I returned from the Key West Literary Seminar this weekend with two notebooks filled with poem drafts, ideas, notes, reading suggestions and more. It was wonderful to be able to attend two food writing seminars and in-between, an advanced poetry workshop with Jane Hirshfield.
For me, a poet who attends short writing programs about every two years since graduate school, it is hard to say if the best part was attending Jane’s workshop, allowing myself more time to write or meeting other writers. While the food writing seminars were interesting, I snuck in extra writing and workshopping time between the sessions that related most to my writing projects.

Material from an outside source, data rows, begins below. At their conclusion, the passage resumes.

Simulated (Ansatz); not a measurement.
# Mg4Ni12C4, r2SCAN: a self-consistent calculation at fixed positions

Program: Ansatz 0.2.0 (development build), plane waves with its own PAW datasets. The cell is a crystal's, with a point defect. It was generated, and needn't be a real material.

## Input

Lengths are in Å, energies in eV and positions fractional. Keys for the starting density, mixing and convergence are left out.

The first question I received from other writers after I returned was, “Should I do it next year?” Overall, I’m happy that I dedicated time, energy and money to the program. (Speaking of money, they do offer generous financial assistance, which made it possible for me to attend.) If you are considering it, be sure to look carefully at the theme that organizes the future sessions. The food theme, which I enjoy as a food blogger myself, was sometimes more dominant than the literary aspects of the conversations. That said, I learned a lot, especially during the workshop. As would be true with any program, be sure to choose a workshop leaders whose work and approach you admire.
I’ve admired poet Jane Hirshfield since I first started reading poetry. If you are looking to work with her or hear her read, she suggested following her page on the Steven Barclay Agency site. For more on the seminar, including future broadcasts of readings and discussions, see Littoral, the Key West Literary Seminar’s blog. Next year the theme will be, “Yet Another World,” with authors like Margaret Atwood, William Gibson and Joyce Carol Oats.
In this first month of a new year my resolution is to dedicate myself to drafting and revising poems Jane Hirshfield’s simple and poignant advice to “write better.” I look forward to sharing more about the seminar in future posts.